“The school values of Love, Courage and Respect are shown in the caring attitude of pupils and adults supporting each other in all aspects of school life.”   National Society Inspection of Anglican and Methodist Schools Report 2018

“The behaviour of pupils is good.  Pupils are polite, courteous and welcoming to visitors.  Pupils take pride in their work, their appearance and the school in general.  They conduct themselves well around the school.”  Ofsted Report 2016

Our School Aims state “Within a Christian ethos we strive to create a caring community.  We encourage all members of our school to respect themselves and each other.  We establish high standards of behaviour, reinforced by praise and underpinned by Christian values.”

Our School Values are Love, Courage and Respect.  In order to achieve our aims, it is important that the highest standards of behaviour are expected of all children and adults within the school.

Our Christian ethos enables us to talk with the children about care and respect for each other, within Christian principles.  It gives us a basis for exploring with the children the fact that making mistakes is part of our human frailty and that honesty and openness when we make a mistake is the best way forward, so that together we can reach a point of forgiveness and be helped to try harder in the future.  We encourage our children to show Love and Respect for each other and for the school, and to have the Courage to own up and face the consequences when they have not made good choices, We help children to understand that forgiveness does not mean they can behave badly and then just say sorry – that it is about learning to truly appreciate the needs and feelings of others and doing everything in their power to behave well so that everyone is safe and happy.  

A culture of positive praise and encouragement exists in the school. This should be promoted and developed at all times, so that we build children’s self esteem and help them to take pride in themselves.  As well as adults praising and encouraging good behaviour, we encourage children to tell us good news about each other’s behaviour, and to model good behaviour to each other. 

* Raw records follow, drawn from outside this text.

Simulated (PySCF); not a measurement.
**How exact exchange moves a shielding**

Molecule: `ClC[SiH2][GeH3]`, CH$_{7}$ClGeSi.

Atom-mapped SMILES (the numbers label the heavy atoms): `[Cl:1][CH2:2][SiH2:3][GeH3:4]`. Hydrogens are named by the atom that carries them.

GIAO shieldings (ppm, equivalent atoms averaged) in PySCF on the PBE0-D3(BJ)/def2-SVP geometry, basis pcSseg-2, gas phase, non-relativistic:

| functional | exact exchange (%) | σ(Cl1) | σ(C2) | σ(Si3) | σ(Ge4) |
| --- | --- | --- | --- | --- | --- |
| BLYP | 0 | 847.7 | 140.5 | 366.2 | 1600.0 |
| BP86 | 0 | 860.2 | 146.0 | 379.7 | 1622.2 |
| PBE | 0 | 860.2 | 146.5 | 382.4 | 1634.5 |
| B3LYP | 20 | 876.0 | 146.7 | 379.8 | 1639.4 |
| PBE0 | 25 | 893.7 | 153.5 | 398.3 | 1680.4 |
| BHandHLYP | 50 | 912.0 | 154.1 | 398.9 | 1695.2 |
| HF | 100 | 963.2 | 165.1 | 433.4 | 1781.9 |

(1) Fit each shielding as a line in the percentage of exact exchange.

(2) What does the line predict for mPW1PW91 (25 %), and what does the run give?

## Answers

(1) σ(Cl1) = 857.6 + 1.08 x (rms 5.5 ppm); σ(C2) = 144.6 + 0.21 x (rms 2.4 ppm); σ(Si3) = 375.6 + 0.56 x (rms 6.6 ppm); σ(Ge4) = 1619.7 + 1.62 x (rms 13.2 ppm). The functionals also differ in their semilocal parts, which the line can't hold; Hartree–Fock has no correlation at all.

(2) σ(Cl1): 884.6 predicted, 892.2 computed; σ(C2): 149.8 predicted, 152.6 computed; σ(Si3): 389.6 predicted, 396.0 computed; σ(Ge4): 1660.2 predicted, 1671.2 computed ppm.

Key Principles on which our Behaviour policy is based: 

  • Everyone has a right to be safe and be treated with respect. 
  • Everyone has a responsibility to behave appropriately. 
  • A consistent approach is essential for children to feel secure. 
  • Children do best when they have clear boundaries and when they know we have high expectations of them. 
  • Children thrive on praise – it is our role to catch them being good.
  • Positive approaches which focus on reinforcing and rewarding appropriate behaviour are more effective than those which focus on punishing unacceptable behaviour. 
  • Wherever possible, we praise children publicly; and correct their behaviour quietly and individually. 
  • Adults in school should be role models of exemplary behaviour and warm, caring, respectful relationships with those around them.
  • Parents are partners in the process of promoting social, emotional development and good behaviour. 
  • Everyone involved in promoting good behaviour in our school needs to be aware of our policy, procedures and practices. 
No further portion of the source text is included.